Can we get a real teacher for once?

Working as a volunteer teacher for underprivileged children was fulfilling, writes “Megan Richmond” in The Onion.

Was it always easy? Of course not. But with my spirit and determination, we were all able to move forward.

Can We Please, Just Once, Have A Real Teacher, fourth-grader “Brandon Mendez’ responds. |

Just once, it would be nice to walk into a classroom and see a teacher who has a real, honest-to-God degree in education and not a twentysomething English graduate trying to bolster a middling GPA and a sparse law school application. I don’t think it’s too much to ask for a qualified educator who has experience standing up in front of a classroom and isn’t desperately trying to prove to herself that she’s a good person.

I’m not some sort of stepping stone to a larger career, okay? I’m an actual child with a single working mother, and I need to be educated by someone who actually wants to be a teacher, actually comprehends the mechanics of teaching, and won’t get completely eaten alive by a classroom full of 10-year-olds within the first two months on the job.

How about a person who can actually teach me math for a change? Boy, wouldn’t that be a novel concept!

“We’re not adopted puppies you can show off to your friends” on Tumblir, Mendez writes.

I can’t afford to spend these vital few years of my cognitive development becoming a small thread in someone’s inspirational narrative.

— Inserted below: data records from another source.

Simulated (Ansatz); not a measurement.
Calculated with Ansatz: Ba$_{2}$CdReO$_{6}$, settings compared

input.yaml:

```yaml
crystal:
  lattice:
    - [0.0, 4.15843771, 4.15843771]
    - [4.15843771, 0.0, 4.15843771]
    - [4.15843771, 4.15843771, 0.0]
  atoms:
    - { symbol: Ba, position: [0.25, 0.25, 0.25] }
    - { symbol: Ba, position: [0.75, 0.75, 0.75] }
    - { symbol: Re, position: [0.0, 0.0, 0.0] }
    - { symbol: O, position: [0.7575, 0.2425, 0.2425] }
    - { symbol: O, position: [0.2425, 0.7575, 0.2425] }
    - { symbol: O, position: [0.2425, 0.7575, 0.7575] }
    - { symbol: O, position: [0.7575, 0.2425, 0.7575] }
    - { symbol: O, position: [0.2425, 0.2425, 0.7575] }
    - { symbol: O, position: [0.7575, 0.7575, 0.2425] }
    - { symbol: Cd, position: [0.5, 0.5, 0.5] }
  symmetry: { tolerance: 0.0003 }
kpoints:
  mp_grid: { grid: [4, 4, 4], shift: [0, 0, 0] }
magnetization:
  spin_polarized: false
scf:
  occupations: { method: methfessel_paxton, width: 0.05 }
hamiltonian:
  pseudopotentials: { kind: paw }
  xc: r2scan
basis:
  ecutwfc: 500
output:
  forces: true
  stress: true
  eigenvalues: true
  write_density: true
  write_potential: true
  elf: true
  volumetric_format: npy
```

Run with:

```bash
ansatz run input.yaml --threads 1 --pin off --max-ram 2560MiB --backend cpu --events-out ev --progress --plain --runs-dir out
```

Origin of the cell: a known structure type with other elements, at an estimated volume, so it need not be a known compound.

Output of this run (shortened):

Via Teach for America’s new blog, Pass the Chalk.


About Joanne


  1. Miller Smith says:

    If the child’s school system is anything like mine it has no qualified applicants for the position.

  2. When satire and real life are indistinguishable it isn’t satire that has to be examined.

  3. BadaBing says:

    This child needs a father more than he needs a “qualified” teacher.

  4. Hey Joanne, maybe you ought to have some boilerplate to paste in at the beginning of any post about a story from The Onion.